Personally, I think that MS bit off way more than it could chew with Vista. They shot for the moon when in reality they should have been happy with breaking Earth orbit. If you look at the evolution of MacOS, you'll see many iterative improvements every 18 or so months. It kept the OS fresh, added features at a reasonable pace for both developers and users, and didn't get sucked into development hell. OS X has taken this approach with it's point releases every year or so. OS X, while a huge shift from OS 9, wasn't on the same scale as the Vista shift is for Microsoft.

Oh, and Slashdot gets mentioned too ;-). (0)

Anonymous Coward | more than 8 years ago | (#15538906)

Well of course we do. We've been telling them what they're doing wrong for years!

Minor Mismanagement of Manpower? (2, Funny)

Lectrik (180902) | more than 8 years ago | (#15538909)

From the summary:
All in all it gives a nice insight into why Vista will be late, from a different perspective. Oh, and Slashdot gets mentioned too;-).
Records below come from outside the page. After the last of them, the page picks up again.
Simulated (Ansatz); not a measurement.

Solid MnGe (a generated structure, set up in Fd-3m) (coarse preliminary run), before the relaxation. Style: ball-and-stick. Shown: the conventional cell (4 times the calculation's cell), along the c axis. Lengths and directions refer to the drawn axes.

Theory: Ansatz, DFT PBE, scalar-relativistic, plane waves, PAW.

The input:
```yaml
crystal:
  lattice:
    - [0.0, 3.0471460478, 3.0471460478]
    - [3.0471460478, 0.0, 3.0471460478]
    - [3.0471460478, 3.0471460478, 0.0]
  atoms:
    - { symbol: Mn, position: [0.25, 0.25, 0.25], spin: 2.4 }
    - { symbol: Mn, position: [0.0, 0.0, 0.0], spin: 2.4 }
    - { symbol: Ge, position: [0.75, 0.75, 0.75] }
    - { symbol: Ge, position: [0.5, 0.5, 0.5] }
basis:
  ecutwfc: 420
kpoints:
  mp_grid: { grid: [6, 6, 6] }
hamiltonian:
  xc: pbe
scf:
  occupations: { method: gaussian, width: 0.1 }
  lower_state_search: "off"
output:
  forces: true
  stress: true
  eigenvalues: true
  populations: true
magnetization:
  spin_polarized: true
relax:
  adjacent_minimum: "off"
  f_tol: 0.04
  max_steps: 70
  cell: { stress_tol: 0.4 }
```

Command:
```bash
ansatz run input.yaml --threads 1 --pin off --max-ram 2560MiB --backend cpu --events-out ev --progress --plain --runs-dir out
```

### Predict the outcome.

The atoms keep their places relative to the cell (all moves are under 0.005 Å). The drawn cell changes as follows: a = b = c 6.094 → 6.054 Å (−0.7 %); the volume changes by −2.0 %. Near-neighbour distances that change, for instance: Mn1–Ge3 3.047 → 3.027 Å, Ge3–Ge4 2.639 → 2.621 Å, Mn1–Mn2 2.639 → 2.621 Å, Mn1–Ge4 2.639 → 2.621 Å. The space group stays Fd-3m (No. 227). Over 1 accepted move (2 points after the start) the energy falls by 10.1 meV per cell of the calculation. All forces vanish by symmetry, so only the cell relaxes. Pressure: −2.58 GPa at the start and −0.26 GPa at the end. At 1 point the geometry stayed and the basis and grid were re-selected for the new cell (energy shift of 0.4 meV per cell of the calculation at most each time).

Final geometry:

So they admit that Vista is late because their programmers were too busy bashing the PS3, reading TFA and generating FUD on slashdot?
Realy people, I'd expect management to delegate that to the suits in PR or Marketing

In summary (1)

finkployd (12902) | more than 8 years ago | (#15538910)

It takes time to rip out all the interesting features so that your coders can devote more effort to making sure the DRM is rock solid. But when you are building an entire OS around a feature nobody actually wants, you might as well take your time and do it right.

(I'm not an anti-windows fanboy, Server 2003 is quite a nice OS)

Finkployd

Re:In summary (0)

Anonymous Coward | more than 8 years ago | (#15538976)

Isn't server 2003 just XP rebadged?

What? (0)

Anonymous Coward | more than 8 years ago | (#15538916)

From TFA:
Admittedly, this essay would be easier written for Slashdot, where taut lines divide the world crisply into black and white. "Vista is a bloated piece of crap," my furry little penguin would opine, "written by the bumbling serfs of an evil capitalistic megalomaniac." But that'd be dead wrong. The truth is far more nuanced than that. Deeper than that. More subtle than that.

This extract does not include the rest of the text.